Further, the instructions to the FR Y-10 contained rebuttable presumptions of control if any of the following situations occurred:
- Company A entered into a management agreement with Company B under which Company A exercised significant influence over Company B’s general management or overall operations;
- Company A controlled more than 5 percent of a class of voting securities of Company B, one or more individuals served as director or officer of both Company B and Company A, and no person unaffiliated with Company A controlled 5 percent or more of Company B;
- Company A controlled more than 5 percent of a class of voting securities of Company B and together with directors or officers of Company A controlled more than 25 percent of a class of voting securities of Company B;
- Company A controlled 10 percent or more of a class of voting securities of Company B, and an individual served as both a director or officer of Company B and a director or officer of Company A; or
- Staff at the Federal Reserve or the appropriate Federal Reserve Bank informed the banking organization that, for purposes of the FR Y-6, Y-7, and Y-10, Company A was deemed to control Company B.

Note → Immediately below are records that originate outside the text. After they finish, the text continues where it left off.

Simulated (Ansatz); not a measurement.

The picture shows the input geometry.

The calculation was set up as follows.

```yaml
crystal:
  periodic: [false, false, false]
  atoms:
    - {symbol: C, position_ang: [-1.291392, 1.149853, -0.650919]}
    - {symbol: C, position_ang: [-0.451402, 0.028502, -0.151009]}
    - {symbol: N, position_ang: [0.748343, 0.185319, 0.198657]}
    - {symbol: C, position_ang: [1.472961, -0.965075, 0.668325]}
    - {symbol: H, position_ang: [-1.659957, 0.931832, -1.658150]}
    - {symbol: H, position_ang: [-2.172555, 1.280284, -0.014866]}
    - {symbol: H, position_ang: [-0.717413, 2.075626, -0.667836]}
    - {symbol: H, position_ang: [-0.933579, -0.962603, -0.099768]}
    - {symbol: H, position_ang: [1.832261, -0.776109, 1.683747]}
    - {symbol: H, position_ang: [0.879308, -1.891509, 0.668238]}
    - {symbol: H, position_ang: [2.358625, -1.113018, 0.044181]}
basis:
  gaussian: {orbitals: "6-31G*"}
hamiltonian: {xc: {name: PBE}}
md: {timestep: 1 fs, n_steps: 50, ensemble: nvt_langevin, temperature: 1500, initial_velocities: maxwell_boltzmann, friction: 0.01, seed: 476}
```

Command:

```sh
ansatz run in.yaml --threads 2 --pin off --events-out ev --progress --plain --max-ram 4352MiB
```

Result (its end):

Notably absent from this definition was any reference to the controlling influence test under the BHCA and the Federal Reserve’s Regulation Y. When the Federal Reserve approved a final rule in 2020 to revise and codify its approach for determining whether one company has control over another for purposes of the BHCA and HOLA, as amended (“2020 Control Rule”), it indicated that it would consider making conforming revisions to other elements of its regulatory framework but was not doing so at that time.3
The 2022 revisions to the FR Y-10 conform the definition of control in the instructions to the FR Y-10 to a significant part of the approach the Federal Reserve took in the 2020 Control Rule. It does so by replacing the prior definition and rebuttable presumptions with the following definition:
- Company A controls 25 percent or more of any class of voting securities of Company B;4
- Company A elects a majority of Company B’s board of directors, trustees, general partners, or others with similar management responsibilities under the company’s organizing documents;
- Company A is a general partner, managing member, or trustee of Company B; or
- In certain situations where Company A acquires all or substantially all of Company B’s assets.
In addition, Company A generally is deemed to control Company B if Company A is presumed to control Company B under any of the presumptions of control in the 2020 Control Rule or if staff at the Federal Reserve or the appropriate Federal Reserve Bank has informed the banking organization that, for purposes of the FR Y-6, Y-7, and Y-10, Company A is deemed to control Company B.
For existing relationships, banking organizations must file any FR Y-10s that are necessary to account for the revised definition within 30 days of the effective date (i.e., by the end of April 2023). However, the 2022 revisions contain a grandfathering provision through which a BHC or a SLHC is not required to treat a company as controlled if either:
- The relationship between Company A and Company B was reviewed by Federal Reserve System staff prior to September 30, 2020, and was not determined to constitute control; or
- The relationship between Company A and Company B was reasonably determined not to constitute control by Company A at the time the relationship was established.
The grandfathering provision is not available if the relationship between Company A and Company B changed or changes materially from the date of prior review.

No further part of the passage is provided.